<http://www.macroscan.org/cur/jul05/cur150705Debt_Forgivness.htm>

 Debt-Forgiveness as Imperialism
Jul 15th 2005, Jayati Ghosh

There was a time, some decades ago, when analysts could write of "aid
as imperialism". Today, when official aid is all but defunct, it is
more correct to describe the current tendency of debt-forgiveness as
imperialism. There is much that is appalling about imperialism today –
the dastardly occupation of Iraq which has brutalised the entire
society, is but one particularly telling example. But the militaristic
and resource-grabbing aspects of imperialism may be distracting from
other deep and continuing features which are also doing great damage
to countries across the world.

What is even more obscene is when imperialism is not naked in its
violence, but disguised as charity and empathy for the oppressed, and
when the rest of the world is made to applaud the benevolent concern
expressed by the great powers. This is what has been happening around
the recent G-8 Summit meeting, which made it a point to continue
despite the London bombings, in order to push through what it claimed
was a "historic" and "unprecedented" debt relief package for some of
the poorest countries of the world.

This was accompanied by a concert extravaganza of the trendiest
"feel-good" pop stars around, such as Bob Geldof and Bono, to provide
entertainment to accompany the good deed, as well as a media blitz
supported by almost the entire world's press and television. So much
so that even otherwise well-informed and progressive people in the
developing world were fooled into thinking that, for a change, the
leaders of the core capitalist countries were actually thinking about
doing some good for people desperately in need of it.

Unfortunately, a more cynical perspective is actually the correct one.
The G-8 debt relief deal is actually a paltry and niggardly reduction
of a small part of a debt that has grown to gigantic proportions more
because of adding on unpaid interest than because of any recent flows
of fresh resources. And this pathetic amount is being traded for yet
more major concession made by the debtor countries, in terms of
sweeping and extensive privatisation of public services and utilities,
which is about all that is left for governments to sell in these
countries, as well as large increases in indirect taxes which fall
disproportionately on the poor.

Consider the main elements of this "generous" deal. To begin with,
only 18 countries are to "benefit" from the G8's so-called generosity.
They are all countries that have been through this before – most
recently through the highly publicised HIPC initiative (for heavily
indebted poor countries) launched in 1996. The HIPC initiative, which
was greeted with similar if less musical fanfare, has since failed
utterly, either in relieving the burden of debt or improving
conditions in the countries concerned. Estimates by UNCTAD suggest
that the 27 HIPC beneficiary countries, for example, will be making
bigger debt repayments in 2005 than in 2003.

Even for these 18 countries, the debt relief is very partial and is
nowhere near complete cancellation. It mainly concerns only some
bilateral debt and the debt held by the World Bank and the African
Development Bank, which amounts to a very small proportion of the
total debt of the concerned countries. The British proposal only
intended to take over repayments between now and 2015.

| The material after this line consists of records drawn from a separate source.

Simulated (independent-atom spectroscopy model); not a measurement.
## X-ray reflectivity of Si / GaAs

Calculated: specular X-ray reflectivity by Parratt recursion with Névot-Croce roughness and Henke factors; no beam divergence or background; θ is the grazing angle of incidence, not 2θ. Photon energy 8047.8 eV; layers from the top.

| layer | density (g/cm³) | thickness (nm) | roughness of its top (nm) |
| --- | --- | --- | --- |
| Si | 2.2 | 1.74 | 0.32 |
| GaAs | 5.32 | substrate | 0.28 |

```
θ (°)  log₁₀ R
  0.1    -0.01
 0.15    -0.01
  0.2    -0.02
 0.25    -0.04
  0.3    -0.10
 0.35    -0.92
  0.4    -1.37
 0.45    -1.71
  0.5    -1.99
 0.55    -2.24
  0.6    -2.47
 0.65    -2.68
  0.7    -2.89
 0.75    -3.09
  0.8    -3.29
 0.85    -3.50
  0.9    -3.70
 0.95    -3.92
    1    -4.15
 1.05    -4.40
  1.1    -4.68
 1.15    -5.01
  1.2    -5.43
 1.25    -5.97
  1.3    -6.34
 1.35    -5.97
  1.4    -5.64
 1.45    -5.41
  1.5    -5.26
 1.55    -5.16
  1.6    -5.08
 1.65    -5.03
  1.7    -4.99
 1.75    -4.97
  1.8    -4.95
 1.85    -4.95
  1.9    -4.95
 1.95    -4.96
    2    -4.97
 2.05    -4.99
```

The total financial burden on the G-8 of the entire operation would
amount to some $2 billion a year, which should be compared to the
estimated $350 billion annually devoted by the G8 to farming subsidies
or the $700 billion spent by the G-8 on military expenditure. The
annual amount spent by all these G-8 countries put together for the
announced cancellation is less than half of the amount the US
government spends every month on its continued illegal occupation of
Iraq. Even this trivial amount for the US would be financed through
the US development aid budget, reducing aid provided elsewhere and not
involving any additional resources.

It is true that the current deal is an improvement on the HIPC
initiative in that what has been agreed upon is a real cancellation
that would bear on the principal of the debt, rather than simply a
financial contribution towards the debt service paid to multilateral
institutions. But even so, the announced cancellations would not even
amount to a complete cancellation of debt for these 18 countries, who
would still have to deal with a large amount of multilateral debt.

What do the recipient countries have to provide in return for this
munificence which will not even be noticed in the budgets of the
governments of rich countries? The answer is that they will have to
further sell their natural resources, their public assets, and deprive
their people of the basic conditions of a decent life, in order to
advance the profiteering by large corporations from the G-8 countries
and elsewhere.

The G8 decision represents a continuation of the HIPC initiative,
which insisted upon the imposition and intensification of heavily
neoliberal policies that have already ravaged poor debtor countries.
Consuder some of the main elements of the conditionalities:

• privatisation of natural resources and of strategic economic sectors
to the benefit of large multinational corporations;

• higher cost of health care and education, directly affecting the
access of the poor to these basic socio-economic rights;

• increases in VAT, a regressive tax, which means increased costs and
lower real incomes of ordinary people;

• free flow of capital, which leads to great volatility of exchange
rates and capital flight by the elite;

• lower tariff protection, which leads to thousands of small and
middle producers losing their livelihoods because they cannot compete
with imported goods.

It is not hard to see that this is a deal designed to further the
economic interests of imperialism, which has once again been sold
across the world as a huge concession made to the world's poor. In the
words of the poet, "After such knowledge, what forgiveness?"